To understand the failure of the president’s trip to the Middle East, which is foreordained and doesn’t have to be completed in order to fail, take note of two words that the president will not utter: "occupied territories."
Let’s review the situation from the standpoint of international law. The West Bank, Gaza, the Golan Heights, East Jerusalem and a smidgen of Lebanon the Israelis still occupy are officially designated as occupied territories. They were seized in war. Jerusalem is officially an international city, so designated by the United Nations partition resolution that created the state of Israel. The Israelis, of course, long ago declared the resolution null and void.
As occupied territories, they fall under the Geneva Conventions. An occupying power is not allowed to take land or to build settlements in occupied territory. It is not allowed to destroy homes, to uproot olive groves, to deport people, and to wall the area off all of which the Israelis have done and are continuing to do.
This brings us to the equation of negotiations. It is impossible for the Palestinians, whose land is occupied and whose lives are totally controlled by the most powerful military state in the Middle East, to make any concessions. To make a concession, you have to have something. They have nothing. They have no power. They don’t control their land, their borders, their access to the sea or the air, the water or even their movements within the territories. Thanks to the American vetoes, they don’t even have any recourse in the U.N.
The only party, then, that can make concessions is Israel, and Israel is not making any concessions, since it far prefers land to peace with an enemy that is virtually powerless.
Therefore, if the U.S. refuses to pressure Israel, there will be no peace. President Bush’s trip is nothing more than a public-relations ploy to simulate an interest in peace. Bush is, however, unwilling to say or do anything that might actually result in Israeli concessions and therefore in peace. In fact, the main purpose of Bush’s visit is to harangue the Arabs about the alleged dangers of Iran. He refuses to talk to the elected representatives of the Palestinians, who are Hamas members.
I see no change in Bush’s thinking, if you can call it that, at all, but I do notice that he looks depressed. The last two public appearances I’ve watched on television show an unhappy man. The old cockiness and the silly smiles seem to have vanished. It could be that slowly the news is trickling into his brain that his administration has been a flop.

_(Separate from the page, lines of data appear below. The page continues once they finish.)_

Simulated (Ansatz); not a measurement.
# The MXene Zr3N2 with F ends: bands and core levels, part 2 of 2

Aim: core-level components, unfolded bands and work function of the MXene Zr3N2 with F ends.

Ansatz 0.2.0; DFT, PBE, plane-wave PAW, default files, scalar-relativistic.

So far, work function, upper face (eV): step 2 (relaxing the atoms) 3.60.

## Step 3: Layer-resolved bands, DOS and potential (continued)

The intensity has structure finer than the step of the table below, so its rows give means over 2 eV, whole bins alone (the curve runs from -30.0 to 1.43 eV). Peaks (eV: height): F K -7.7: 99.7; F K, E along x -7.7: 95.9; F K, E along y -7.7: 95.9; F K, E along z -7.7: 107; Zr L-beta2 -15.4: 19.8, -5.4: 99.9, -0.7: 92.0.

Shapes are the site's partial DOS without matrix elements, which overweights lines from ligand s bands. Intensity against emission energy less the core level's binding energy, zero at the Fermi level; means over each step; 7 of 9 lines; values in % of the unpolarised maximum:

In the meantime, the Palestinians continue to suffer, the world continues to ignore their suffering, and the kettle that is the Middle East continues to simmer. It is never wise for either an individual or a country to believe that because it is powerful today it will always be powerful. The Middle East is an open-air museum of the ruins of past conquerors.
It’s quite a sad situation for everyone concerned. If I were an Israeli, I’d be concerned about forcing another generation of Palestinians to live in poverty and bitterness. I’d be concerned that another generation of Israeli children is going to have to grow up in a militarized state in the midst of a larger population that hates them. As an American, I’m concerned that cowardly politicians are putting Americans at risk out of fear of a domestic lobby.